Many Lafayette Square neighbors want Praxair out
By Tom Weber, KWMU
St. Louis, MO – A member of the Lafayette Square neighborhood association says he can't see any scenario where residents would want Praxair reopening its plant.
Investigators are still working at the plant on Chouteau, where a massive fire on Friday shut down I-64 and forced evacuations. Large canisters of propane and other gases exploded, as well, and hurled debris across the neighborhood.
No one was hurt, including the 24 people on Praxair's property when the fire started.
But Mark Ferris, who sits on the Lafayette Square Restoration Committee, says the incident raised concerns with his neighbors.
He says the last company to use that property before Praxair, Airco, promised neighbors nothing volatile would be handled. He says he wasn't aware that had changed with Praxair's arrival until Friday.
"There are just all sorts of stories floating around about the near misses of people getting hurt, so we are just so happy that nothing happened," Ferris said.
"But now that we see the potential of what can happen there we will be contacting the mayor and the governor and telling them about our wishes that Praxair not reopen at that sight."

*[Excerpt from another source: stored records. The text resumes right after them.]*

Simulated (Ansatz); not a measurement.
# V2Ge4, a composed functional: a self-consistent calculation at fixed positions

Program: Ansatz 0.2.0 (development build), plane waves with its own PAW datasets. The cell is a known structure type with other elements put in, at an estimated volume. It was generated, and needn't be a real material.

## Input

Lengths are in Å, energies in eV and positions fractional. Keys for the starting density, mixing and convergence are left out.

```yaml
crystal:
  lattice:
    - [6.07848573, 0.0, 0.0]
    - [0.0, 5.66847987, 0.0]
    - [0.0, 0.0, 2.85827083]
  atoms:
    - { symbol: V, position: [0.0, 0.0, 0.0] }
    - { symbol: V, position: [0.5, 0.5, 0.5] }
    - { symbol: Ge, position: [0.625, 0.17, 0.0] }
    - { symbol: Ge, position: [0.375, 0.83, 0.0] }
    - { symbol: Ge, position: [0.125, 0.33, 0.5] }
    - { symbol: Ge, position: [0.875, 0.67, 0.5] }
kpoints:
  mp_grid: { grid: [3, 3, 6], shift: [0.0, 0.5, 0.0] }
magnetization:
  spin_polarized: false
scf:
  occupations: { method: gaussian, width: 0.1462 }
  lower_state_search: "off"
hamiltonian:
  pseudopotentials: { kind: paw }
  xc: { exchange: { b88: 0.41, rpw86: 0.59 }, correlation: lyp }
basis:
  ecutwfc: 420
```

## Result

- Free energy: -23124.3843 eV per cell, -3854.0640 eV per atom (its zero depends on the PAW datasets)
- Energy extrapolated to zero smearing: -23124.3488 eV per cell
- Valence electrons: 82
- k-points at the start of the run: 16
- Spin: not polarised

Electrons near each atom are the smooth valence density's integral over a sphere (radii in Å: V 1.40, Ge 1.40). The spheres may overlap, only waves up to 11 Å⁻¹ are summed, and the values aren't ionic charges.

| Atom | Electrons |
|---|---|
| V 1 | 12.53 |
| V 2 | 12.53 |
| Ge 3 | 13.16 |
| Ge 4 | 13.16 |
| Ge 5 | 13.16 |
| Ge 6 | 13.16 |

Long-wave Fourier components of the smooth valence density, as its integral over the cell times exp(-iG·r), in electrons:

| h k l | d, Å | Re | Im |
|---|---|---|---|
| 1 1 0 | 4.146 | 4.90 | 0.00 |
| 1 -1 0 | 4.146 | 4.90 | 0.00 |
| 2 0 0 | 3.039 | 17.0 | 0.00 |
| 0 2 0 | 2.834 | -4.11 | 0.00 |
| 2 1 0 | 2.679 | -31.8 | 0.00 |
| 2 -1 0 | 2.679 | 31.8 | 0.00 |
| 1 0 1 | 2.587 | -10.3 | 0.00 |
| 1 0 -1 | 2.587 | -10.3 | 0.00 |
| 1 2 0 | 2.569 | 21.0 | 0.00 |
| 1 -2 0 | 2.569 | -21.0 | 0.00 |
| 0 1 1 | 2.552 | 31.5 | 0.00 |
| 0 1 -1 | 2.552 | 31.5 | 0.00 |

The neighborhood association's board will hold a previously-scheduled meeting Tuesday night. Ferris says he expects a lot of people to show up, but also says the association may schedule a special meeting, possibly with officials from Praxiar, to dicsuss the matter.
"It's not an issue about whether they supply an important service, but it's where they're located. It just doesn't belong in a residential neighborhood."
The investigation into the fire continues, though no one can get to the area of the plant where the fire is thought to have started.
It's in the property's southeast corner, where the company stored tanks of propane and acetylene.
Investigators from the U-S Chemical Safety Board will return to Washington tonight (Monday), after surveying the Praxair plant this weekend. The board can't fine or cite any company, but it can make recommendations to prevent other such incidents.
Investigator Stephen Selk says he's particularly concerned with the gas canisters that were launched into the surrounding neighborhood: "We want to do some inquiry as to why so many cylinders exploded.
"We believe hundreds of cylinders actually exploded."
Selk says the farthest debris he's found landed 900 feet from Praxair's property.
But he also adds it possible the exact cause of the fire will never be known: "When one has a very damaged fire scene, it can be challenging - and sometimes impossible - to determine the exact nature of the initiating event."